Congratulations!! You have now implemented your cool new bandit policy. Next, let’s move onto running this for real!

3. Testing the Bandit Algorithm

The previous sections introduced the new bandit algorithm to the public API and implemented the underlying policy. What remains to be seen is to use this new algorithm and assess how it performs in action.

Start by creating a new Python file called test_mycoolbandit.py under the /tests folder to implement a class called MyCoolBanditTest. This class inherits from the BaseTest class which extends the unittest framework.

This is where we will implement unit tests to make sure our new bandit policy performs as expected. Every test starts with the test_ prefix followed by some descriptive name.

from tests.test_base import BaseTest

class MyCoolBanditTest(BaseTest):

    # First, implement a simple case using the Public API you created in the first section
    # Utilize the self.predict() utility wrapper method from base test to create test cases quickly
    # When is_predict flag is set to True it returns the predicted arm
    def test_simple_usecase_arm(self):
        arm, mab = self.predict(arms=[1, 2],
                                decisions=[1, 1, 1, 2, 2, 2],
                                rewards=[1, 1, 1, 1, 1, 1],
                                learning_policy=LearningPolicy._MyCoolPolicy(),
                                seed=123456,
                                num_run=1,
                                is_predict=True)

        # Assert the predicted arm
        self.assertEqual(arm, 1)

    # When is_predict flag is set to False it returns the arm_to_prediction
    def test_simple_usecase_expectation(self):
        exp, mab = self.predict(arms=[1, 2],
                                decisions=[1, 1, 1, 2, 2, 2],
                                rewards=[1, 1, 1, 1, 1, 1],
                                learning_policy=LearningPolicy._MyCoolPolicy(),
                                seed=123456,
                                num_run=1,
                                is_predict=False)

        # Assert the arm expectations
        self.assertDictEqual({1: 0, 2:0}, exp)

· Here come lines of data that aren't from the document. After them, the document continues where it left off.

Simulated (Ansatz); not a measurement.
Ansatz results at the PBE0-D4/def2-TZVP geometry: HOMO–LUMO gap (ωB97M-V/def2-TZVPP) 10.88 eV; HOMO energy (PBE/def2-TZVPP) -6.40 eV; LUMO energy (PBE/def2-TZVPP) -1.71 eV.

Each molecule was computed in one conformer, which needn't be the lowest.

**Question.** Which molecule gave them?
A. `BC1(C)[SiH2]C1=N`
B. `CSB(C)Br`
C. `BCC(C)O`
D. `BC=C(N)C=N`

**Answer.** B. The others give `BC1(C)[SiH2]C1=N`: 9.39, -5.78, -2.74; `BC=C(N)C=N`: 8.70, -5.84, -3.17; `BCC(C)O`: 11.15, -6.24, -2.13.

    def test_zero_rewards(self):
        # Test zero/negative rewards

    def test_my_parameter(self):
        # Test how you parameters such as my_parameter
        # effect the behavior of your policy

    def test_within_neighborhood_policy(self):
        # Test your new learning policy within a
        # neighborhood policy when contexts are available.

    def test_fit_twice(self):
        # Test for two successive fit operation
        # Assert that training from scratch is done properly

    def test_partial_fit(self):
        # Test for one fit operation followed by partial_fit operation
        # Assert that online training is done properly

    def test_unused_arm(self):
        # Test the case when an arm remains unused
        # Or when an arm has no corresponding decision or reward

    def test_add_new_arm(self):
        # Test adding a new arm and assert that it is handled properly

    def test_remove_existing_arm(self):
        # Test removing an arm and assert that it is handled properly

    def test_parallelization(self):
        # Test how parallelization behaves for your new bandit using the n_jobs param

    def test_warm_start(self):
        # Test warm start can be executed
        # Assert warm start behavior is as expected

    def test_input_types(self):
        # Test different input types such as
        # strings for arms, data series or numpy arrays for decisions and rewards

To strengthen your test suite, consider other unittests with different number of arms, decisions and rewards to assert that your bandit behaves correctly.

Add corresponding unittests in test_invalid.py to validate the parameters that are passed to your _MyCoolPolicy class.

Congratulations!! You are now ready to share your new cool policy with everyone. Next, let’s send a pull request for code review.

4. Sending a Pull Request

The previous sections finalized the implementation of your cool new policy. This is no small step and deserves its own victory dance! Now it is time to share it with everyone in the world by sending a pull request so that your code can be merged to the master branch.

Preparing a pull request typically involves the following steps:

  1. Add a note about your changes in the CHANGELOG.txt.

  2. Update the library version. You can use a keyword search for “version” to make sure you cover all version fields.

  3. Update the README.md, if necessary.

  4. Update the documentation rst files under the /docsrc folder , if necessary.

  5. If you update any documentation, make sure to recompile the docs by running make github under the /docsrc folder. If you have mabwiser installed and it isn’t in development mode, you will need to uninstall it, as Sphinx first looks for an installed version before using the local package. To install in development mode use pip install -e.

Congratulations!! You are ready to send a Pull Request and include your changes in the MABWiser library. How cool is that? :)